One thing to note: The amplitude of the fitted curve will be the integrated intensity - the area under the peak. You can estimate the initial area as that of a rectangle of height = peak height and width = peak width.

# Run `curve_fit` for each of the peaks in the NMR spectrum and store the output in the lists popt_list and pcov_list

popt_list = []
pcov_list = []

# Your code here...




# uncomment the line below and run the cell to load some code to do this
# %load ../code_snips/run_curve_fits.txt


display(popt_list, pcov_list)

Assessing the fit

Check the optimised parameters of the fitted Lorentzian peaks stored in popt_list. These will be [amplitude, centre, width] for each peak.

Take another look at the spectrum. Do these values look reasonable? It might be difficult to tell with the areas, but remember the rectangular approximation.

The covariance matrix for the fitted functions are in pcov_list. The diagonal elements are the variances of the parameters and these can be used to estimate the errors (uncertainties) on the parameters (see docs for info).

# Calculate the 1-standard deviation errors for each of the parameters of the peaks. 
# Report the parameter values and the associated errors.


def report_peak_fit(popt, perr):
    """Print peak function parameters and 1-sigma errors"""
    report = (f"Amplitude: {popt[0]:.3f} +/- {perr[0]:.3f}\n" 
              f"Centre: {popt[1]:.4f} +/- {perr[1]:.4f}\n"
              f"Width: {popt[2]:.4f} +/- {perr[2]:.4f}\n")

    print(report)

# Write a comment to explain what this code is doing.
errors = [np.sqrt(np.diag(pcov)) for pcov in pcov_list]

for i, pk in enumerate(popt_list):
    print(f"Peak {i+1}")
    report_peak_fit(pk, errors[i])

We can also overlay a spectrum calculated from the optimised peak parameters to see if the fitted peaks look reasonable by eye.

# This function simulates a spectrum using the specified peak shape function and a set of parameters passed as a dictionary.
from simulate import simulate_spectrum

def collate_fitted_peak_parameters(popt):
    """ Make a dictionary of peak parameters """

    parameters = ["ampl", "centre", "width"]
    return dict(zip(parameters, popt))

fitted_peaks = [collate_fitted_peak_parameters(popt) for popt in popt_list] # assemble a list of dictionaries for peak parameters

lor_spec_x, lor_spec_y = simulate_spectrum(lorentzian, nmr_spec["ppm"], fitted_peaks)

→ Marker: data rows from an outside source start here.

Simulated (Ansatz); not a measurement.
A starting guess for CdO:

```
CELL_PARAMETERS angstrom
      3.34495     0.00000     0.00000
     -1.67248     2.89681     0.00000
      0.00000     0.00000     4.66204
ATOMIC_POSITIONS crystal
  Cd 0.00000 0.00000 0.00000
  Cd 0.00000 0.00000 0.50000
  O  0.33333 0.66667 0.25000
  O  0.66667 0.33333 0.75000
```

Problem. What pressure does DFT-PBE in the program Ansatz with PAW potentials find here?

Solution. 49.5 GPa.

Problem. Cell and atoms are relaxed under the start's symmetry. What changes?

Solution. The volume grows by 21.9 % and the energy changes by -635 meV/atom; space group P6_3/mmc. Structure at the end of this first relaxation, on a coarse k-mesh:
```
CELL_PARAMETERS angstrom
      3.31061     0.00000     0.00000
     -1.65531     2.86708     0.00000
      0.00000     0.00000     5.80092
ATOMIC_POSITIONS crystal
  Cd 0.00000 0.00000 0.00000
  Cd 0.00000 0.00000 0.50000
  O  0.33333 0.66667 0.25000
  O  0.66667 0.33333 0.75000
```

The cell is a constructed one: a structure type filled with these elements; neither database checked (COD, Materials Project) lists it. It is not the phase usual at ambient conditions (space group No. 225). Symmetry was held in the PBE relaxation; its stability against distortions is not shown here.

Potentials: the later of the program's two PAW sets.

# y_sigma = nmr_spec["intensity"].std()
# y_errors = [y_sigma for y in nmr_spec["intensity"]]

nmr_spec.plot(x="ppm", 
              y="intensity",
              xlabel="Chemical shift $\\delta$ / ppm",
              ylabel="Intensity",
              kind="scatter",
              marker=".",
              label="Measured")

plt.plot(lor_spec_x, lor_spec_y, color="red", label="Calculated")

plt.legend()
plt.xlim((70, 0))
plt.title(r"$\mathregular{^{13}C}$ NMR spectrum of ethanol")
plt.show()

Does this look like a good fit? Try changing the x-limits to check the fit of the peaks more closely.

Performance metrics

We can also use a variety of metrics to assess how well the modelled spectrum fits the experimental data.

\(R\)² (coefficient of determination) is a statistical measure of how well the model explains the variability of the dependent variable (here, the intensity). Its form is quite intuitive and it is defined as follows:

\[R^2 = 1 - \frac{SSR}{SST}\]

where:

• SSR (Sum of Squared Residuals): also called the residual sum of squares (RSS), is the quantity minimised by least square. It measures the total squared differences between the observed values and the predicted values from the model.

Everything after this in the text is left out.